After graduating from the École du Louvre in 1944, Perrier was variously employed by couturière Marie-Louise Bruyère, film producer Fred Orain, the Embassy of Pakistan in France and Panair do Brasil (Pan American Airways).
Leveraging her father's contacts within the fashion industry, Marie-Jacques Perrier became employed in 1955 as an English-language journalist for the Paris office of Fairchild Publications, partnering her with the budding illustrator Kenneth Paul Block.
Perrier earned wide acclaim for her interviews with many of the decade's most fashionable women, including Jacqueline Kennedy, Estée Lauder, Princess Margaret and Farah Diba Pahlavi.
[5] Through the course of her seven years with Fairchild Publications, Perrier interviewed most of the major Paris-based fashion designers, including Pierre Balmain, Hubert de Givenchy, Nina Ricci and Elsa Schiaparelli.
Later writing for a variety of publications in Paris, London, Milan, Sydney and Buenos Aires, she continued to report on haute couture shows, interviewing a new generation of then up-and-coming designers including Calvin Klein, Thierry Mugler, Oscar de la Renta and Kenzo Takada.
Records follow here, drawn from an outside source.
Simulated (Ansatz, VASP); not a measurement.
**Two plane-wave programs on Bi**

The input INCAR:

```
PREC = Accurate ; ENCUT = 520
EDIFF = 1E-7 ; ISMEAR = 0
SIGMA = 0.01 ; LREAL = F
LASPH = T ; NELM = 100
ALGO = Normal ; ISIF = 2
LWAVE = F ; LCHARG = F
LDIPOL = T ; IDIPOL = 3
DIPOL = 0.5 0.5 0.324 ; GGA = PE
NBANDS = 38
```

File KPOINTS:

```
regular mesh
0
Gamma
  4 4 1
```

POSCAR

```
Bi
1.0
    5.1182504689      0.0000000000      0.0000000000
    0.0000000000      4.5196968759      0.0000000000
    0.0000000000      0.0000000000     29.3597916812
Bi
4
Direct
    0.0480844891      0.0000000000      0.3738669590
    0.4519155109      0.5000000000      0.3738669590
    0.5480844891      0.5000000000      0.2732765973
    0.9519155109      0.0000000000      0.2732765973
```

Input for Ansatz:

[7] Perrier's career as a fashion journalist was remarkable in that it spanned essentially three distinct eras of haute couture, from that of Schiaparelli to Saint Laurent to Mugler.
Following her father's death, Perrier decided to modernize the R-26 artistic salon by offering long-term residence at her family's apartment to foreign students studying in Paris.